Beautiful Boy (15A) ****
STEVE CARELL again proves he can be an effective dramatic actor as well as a funnyman in this moving story of a father trying to help his son through drug addiction.
Based on the true memoirs of San Francisco-based journalist David Sheff and his son, Nic, the film tells the story of Nic’s crystal meth addiction and how it impacts on him and his family.
Carell and Chalamet make a convincing pair, bringing the once-close father and son to life and heading up a strong cast - but the movie’s non-linear storytelling style can have a distancing effect.
The film is at its most powerful when told through the eyes of Carell’s David, a father used to protecting his son, a man who’s gradual realisation that he is unable to ‘fix’ his son’s chronic addiction is heartbreaking to watch.
Rather than focusing on the addiction itself, director Felix Van Groeningen and his team alter their approach, looking instead on the distancing effect it can have between the addict and their loved ones.
Mary Queen of Scots (15A) ***
Mary Queen of Scots is an engaging and good-looking costume drama, but one that struggles to really get to the heart of what motivated Mary and Elizabeth.
Successful theatre director and first-time filmmaker Josie Rourke presents the tragic Scottish monarch and her first cousin, Queen Elizabeth 1, as two sides of the same coin - serious women determined to hold power amid challenges from the men around them. Of course, both women also believed that a claim to the English throne was their God-given right. Elizabeth’s faith was devoutly Protestant, while Catholic Mary came back to Scotland from France following the death of her husband to find her faith an issue in her claim to the throne.

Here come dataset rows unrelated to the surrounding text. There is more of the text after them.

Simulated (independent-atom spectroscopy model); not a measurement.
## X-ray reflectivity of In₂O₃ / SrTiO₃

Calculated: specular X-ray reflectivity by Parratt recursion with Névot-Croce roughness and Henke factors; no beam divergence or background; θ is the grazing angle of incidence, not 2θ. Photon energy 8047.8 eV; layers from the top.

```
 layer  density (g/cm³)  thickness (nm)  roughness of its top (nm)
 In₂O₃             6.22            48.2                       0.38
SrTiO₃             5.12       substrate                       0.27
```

The movie does well in building up both women’s sense of paranoia, both in each other and in the scheming courtiers who surround them.
Both women, the film tells us, hold each other as a threat and in fear, but also view each other in fascination. They face political rivalry and all-round skullduggery in their respective courts, but when Elizabeth learns that Mary is determined to rule as more than a figurehead, it sparks off a series of events that will have dramatic consequences for both women and the course of history.
There are plenty of plot twists, scheming and palace intrigue, but the story develops in an uneven manner and the two leads featuring in separate story threads, though accurate, proves structurally problematic.